I know what you’re thinking, who is Carol Vorderman? If not for the one-sheet Eidos kindly provided, I would have had to "google" her myself. Apparently Carol is one of Britain’s best-known TV personalities, having gained notoriety for hosting “Countdown,” a show in which she rapidly calculates math problems. She’s a member of MENSA with an IQ of 154 and she’s written numerous Sudoku puzzle books. To sum up, she’s a bit of a whiz and considering this particular Sudoku video game was developed in Europe, it’s not surprising she was chosen to endorse the product.
Now on to the bigger question, is Carol Vorderman’s Sudoku any good? The answer, in short, is yes. In fact, Carol Vorderman’s Sudoku is arguably the best Sudoku video game I’ve come across. The reason for that is simple, not only does it offer over a million Sudoku puzzles to solve, but there’s a considerable variety of ways to play.
For starters, in single player, there’s the Classic mode, which allows you to choose from four difficulty levels (Easy, Medium, Difficult, Super-Difficult) and play Sudoku. Then there’s the Arcade mode, offering four additional ways to play Classic Sudoku. First up is “Beat the Clock,” which simply challenges you to complete a puzzle before time runs out. Next is “Extra Time,” another time-based challenge in which you earn extra time by inserting the numbers correctly. In “Perfection,” every mistake or pencil mark you enter costs you time. The goal here is to complete the puzzle in the fastest possible time. Last but not least is “3 Strikes,” which plays just as it reads. Make three mistakes and the puzzle is terminated.
The ultimate test of your Sudoku skills comes in the Career mode. You’ll start with the White Belt Challenge and work your way up to Black Belt. Each belt involves completing a series of puzzles in a specified time. As you move higher up the belts, the puzzles increase in number and difficulty and the time allotted for each puzzle decreases. If you can manage to earn the Black Belt, there’s only one thing left to do to become Sudoku Master, and that’s challenge Carol herself in the mode aptly titled Challenge Carol. Here, you’ll progress through four levels of Sudoku puzzles with the objective of beating the times set by Carol herself. If you already think you’re a Sudoku Master, trust me, you’re in for a real test.

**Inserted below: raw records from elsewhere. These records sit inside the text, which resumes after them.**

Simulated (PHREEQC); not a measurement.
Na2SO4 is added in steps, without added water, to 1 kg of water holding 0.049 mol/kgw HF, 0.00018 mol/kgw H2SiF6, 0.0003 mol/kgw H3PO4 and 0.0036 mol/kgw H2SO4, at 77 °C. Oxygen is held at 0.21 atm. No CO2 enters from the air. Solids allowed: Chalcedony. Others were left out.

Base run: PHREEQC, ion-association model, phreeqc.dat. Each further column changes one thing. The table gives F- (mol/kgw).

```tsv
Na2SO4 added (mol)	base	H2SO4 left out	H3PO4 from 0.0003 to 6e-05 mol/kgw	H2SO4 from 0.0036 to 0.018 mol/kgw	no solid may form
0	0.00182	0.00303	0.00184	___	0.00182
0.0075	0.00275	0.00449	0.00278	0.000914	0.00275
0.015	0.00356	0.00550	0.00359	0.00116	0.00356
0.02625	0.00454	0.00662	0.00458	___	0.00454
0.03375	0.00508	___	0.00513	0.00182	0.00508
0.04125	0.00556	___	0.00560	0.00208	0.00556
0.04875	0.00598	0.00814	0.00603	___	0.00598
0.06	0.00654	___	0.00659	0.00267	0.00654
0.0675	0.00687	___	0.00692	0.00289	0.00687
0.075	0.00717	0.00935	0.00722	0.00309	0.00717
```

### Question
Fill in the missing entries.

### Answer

For those of you who aren’t Sudoku experts, Carol Vorderman’s Sudoku includes several tutorial videos not only explaining the basics of Sudoku, but also offering tips for both easy and super-difficult puzzles. The game also provides various “Assists” to help beginners solve puzzles. There’s even a Sudoku Solver that’s lets you enter any Sudoku puzzle that you might be stuck on, from a newspaper for example, and the game will help solve that puzzle for you.
There are also some multiplayer games available. Quickfire lets you play against a friend using one PSP by taking turns inserting numbers into the grid. The winner is the player who completes half of the puzzle correctly in the quickest time. Time-Attack is similar to Quickfire, except players take turns completing the entire puzzle, or entering as many numbers as possible, before the time runs out. The third and final multiplayer mode is Head-to-Head, which pits two players against each other on the same puzzle. This game is played via wireless link, so if you know somebody else with a PSP and a copy of Carol Vorderman’s Sudoku, you can get your puzzle on. With respect to multiplayer, I would like to have seen an online leaderboard for users to share their quickest times, but we’ve seen so few PSP games use online leaderboards that I can’t really hold that against it.
The presentation in Carol Vorderman’s Sudoku is nice and simple The puzzle is set up so that not only is the square you’re working on highlighted, but so is the row, column and 3x3 mini-grid the square lies within. It really does a great job isolating the portion of the puzzle you need to concentrate on with respect to that square. If you’re unsure whether a number goes in a square or not, you can “pencil” it in along with other numbers, until you know for sure what the correct number is. The layout features mostly light shades of blue, which is easy on the eyes, and the music, consisting of a single track that loops over and over, is surprisingly soothing in its Enya-ish nature.
Carol Vorderman’s Sudoku is available for the PSP, PlayStation 2 and PC. I’m sure each has its advantages but the PSP version is ideal to pull out on your daily commute, on the airplane or while you’re lounging around up at the cottage. If you’re a fan of Sudoku and you’ve been looking for a video game version, I highly recommend Carol Vorderman’s Sudoku. It caters to beginners, challenges experts and offers an impressive variety of ways to play Sudoku.